BRIDGECORP – 18 MONTHS ON
Whilst the legal environment for directors and officers continues to evolve and much of the focus, correctly so, remains on issues such as bribery, the Foreign and Corrupt Practices Act and exposure to cyber crime, the Bridgecorp decision continues to play out in New Zealand and Australia, creating ongoing difficulties for directors and officers.
Bridgecorp concerned a dispute over whether former directors of the Bridgecorp group of companies could obtain an advancement of their defence costs under the companies’ D&O policy, in circumstances where those directors faced potential third party civil claims significantly in excess of the D&O policy limit. The policy, like most D&O policies within the insurance market, aggregated cover for liability and defence costs. As the entire limit of the policy could be required to meet an award of damages in respect of the potential civil claims, the Court ruled that the whole “insurance fund” was subject to a statutory charge created by Section 9 of the Law Reform Act 1936 (NZ) in favour of the claimant directors. This meant that the insurer was obliged to preserve the insurance fund for the claim and the directors were unable to draw upon it for the advancement of defence costs to meet their defence costs.
With similar state-based laws existing in Australia, it raises the question: how will the Australian environment develop?

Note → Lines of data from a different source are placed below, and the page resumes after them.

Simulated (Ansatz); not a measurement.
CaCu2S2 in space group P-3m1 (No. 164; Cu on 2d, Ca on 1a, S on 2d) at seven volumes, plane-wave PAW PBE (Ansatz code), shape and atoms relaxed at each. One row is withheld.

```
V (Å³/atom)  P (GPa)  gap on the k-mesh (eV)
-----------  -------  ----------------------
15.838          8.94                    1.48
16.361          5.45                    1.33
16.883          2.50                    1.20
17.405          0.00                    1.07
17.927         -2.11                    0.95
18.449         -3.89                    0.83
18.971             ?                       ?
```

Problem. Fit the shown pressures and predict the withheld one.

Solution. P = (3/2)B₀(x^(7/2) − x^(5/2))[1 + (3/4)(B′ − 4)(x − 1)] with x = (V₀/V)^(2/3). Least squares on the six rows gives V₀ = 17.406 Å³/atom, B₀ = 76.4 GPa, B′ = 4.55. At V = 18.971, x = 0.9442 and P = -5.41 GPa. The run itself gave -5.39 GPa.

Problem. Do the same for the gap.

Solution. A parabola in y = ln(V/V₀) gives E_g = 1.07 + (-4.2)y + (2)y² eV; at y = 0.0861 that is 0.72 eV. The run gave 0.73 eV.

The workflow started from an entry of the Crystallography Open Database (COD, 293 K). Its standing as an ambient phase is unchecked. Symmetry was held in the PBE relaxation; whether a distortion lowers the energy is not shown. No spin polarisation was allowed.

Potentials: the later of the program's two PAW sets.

Eighteen months have now passed since the Bridgecorp decision was handed down and we have seen a number of developments in both Australia and New Zealand in that time.
Charges have been asserted over the proceeds of a number of D&O policies in New Zealand, including a D&O policy held by failed carpet maker Feltex. Indemnity was sought under the policy when Feltex directors faced claims from former shareholders of the company alleging that Feltex’s 2004 IPO prospectus contained misleading information.